Web Simulator | ShareTechnote

Web Simulation

MLP(Multi Layer Perceptron) III - 3×3 Pattern Recognizer

This tutorial moves the MLP series from learning a single Boolean function (MLP I / MLP II) to learning a real classification task: vertical vs horizontal lines on a 3×3 pixel grid. The architecture is 9-3-1: 9 inputs (pixels), 3 hidden neurons with ReLU, 1 sigmoid output for binary probability.

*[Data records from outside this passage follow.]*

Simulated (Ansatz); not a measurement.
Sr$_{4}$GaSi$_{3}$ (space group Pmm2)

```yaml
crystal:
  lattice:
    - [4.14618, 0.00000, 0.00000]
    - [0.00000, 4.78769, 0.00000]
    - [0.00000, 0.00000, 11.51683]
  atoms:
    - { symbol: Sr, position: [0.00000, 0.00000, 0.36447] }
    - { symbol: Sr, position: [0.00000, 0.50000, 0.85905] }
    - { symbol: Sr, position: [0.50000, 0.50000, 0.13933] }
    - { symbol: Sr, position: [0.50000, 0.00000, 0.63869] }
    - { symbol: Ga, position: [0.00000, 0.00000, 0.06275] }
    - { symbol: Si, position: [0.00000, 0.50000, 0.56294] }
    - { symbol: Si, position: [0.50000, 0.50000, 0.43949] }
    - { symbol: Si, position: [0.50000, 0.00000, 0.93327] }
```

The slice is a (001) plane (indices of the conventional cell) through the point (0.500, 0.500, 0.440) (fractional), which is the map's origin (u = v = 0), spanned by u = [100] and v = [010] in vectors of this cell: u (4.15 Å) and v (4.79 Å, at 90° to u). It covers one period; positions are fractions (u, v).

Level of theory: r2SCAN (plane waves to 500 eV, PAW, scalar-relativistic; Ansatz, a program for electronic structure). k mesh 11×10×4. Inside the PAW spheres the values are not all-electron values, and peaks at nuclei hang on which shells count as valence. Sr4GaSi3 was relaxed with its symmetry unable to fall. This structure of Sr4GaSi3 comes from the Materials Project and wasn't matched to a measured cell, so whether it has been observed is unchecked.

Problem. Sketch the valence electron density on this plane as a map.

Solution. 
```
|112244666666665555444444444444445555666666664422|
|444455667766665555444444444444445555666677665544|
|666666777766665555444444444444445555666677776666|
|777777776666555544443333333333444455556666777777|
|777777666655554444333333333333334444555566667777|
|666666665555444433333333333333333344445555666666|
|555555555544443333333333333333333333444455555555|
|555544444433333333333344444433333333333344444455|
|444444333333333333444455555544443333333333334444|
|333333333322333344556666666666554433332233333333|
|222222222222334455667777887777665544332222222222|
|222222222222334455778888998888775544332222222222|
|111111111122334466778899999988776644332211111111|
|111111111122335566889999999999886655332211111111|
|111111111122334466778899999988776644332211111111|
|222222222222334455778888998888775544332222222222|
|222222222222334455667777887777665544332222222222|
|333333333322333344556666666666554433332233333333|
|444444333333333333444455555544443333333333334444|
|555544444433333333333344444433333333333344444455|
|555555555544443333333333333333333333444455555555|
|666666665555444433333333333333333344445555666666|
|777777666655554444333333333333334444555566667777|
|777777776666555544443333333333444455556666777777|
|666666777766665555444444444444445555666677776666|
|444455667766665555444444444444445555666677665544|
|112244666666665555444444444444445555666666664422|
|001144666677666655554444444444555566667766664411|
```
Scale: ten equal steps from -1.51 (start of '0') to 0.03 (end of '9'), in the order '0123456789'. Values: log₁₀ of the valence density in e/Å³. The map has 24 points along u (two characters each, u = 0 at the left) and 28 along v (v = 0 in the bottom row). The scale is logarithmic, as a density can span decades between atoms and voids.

Despite being small (28 total parameters), this network demonstrates the central idea that makes deep learning work: hidden neurons learn to be feature detectors. After training you'll see specific neurons that "light up" only for horizontal patterns, and others that respond only to verticals — the same mechanism that scales up to recognize objects in CNNs.

NOTE: For underlying theory, see this note.

Sections

Mathematical Foundation
Feature Detection: Why It Works
Training Setup
Simulation
Usage
Parameters
Buttons and Controls
Limitations

Mathematical Foundation

The 9-3-1 network computes:

h_j = ReLU(Σ_i=1⁹ w_ij · x_i + b_j) for j = 1, 2, 3
y = σ(Σ_j=1³ v_j · h_j + c)

where ReLU(z) = max(0, z) and σ(z) = 1/(1 + e^−z). The output y is the predicted probability that the pattern is a horizontal line.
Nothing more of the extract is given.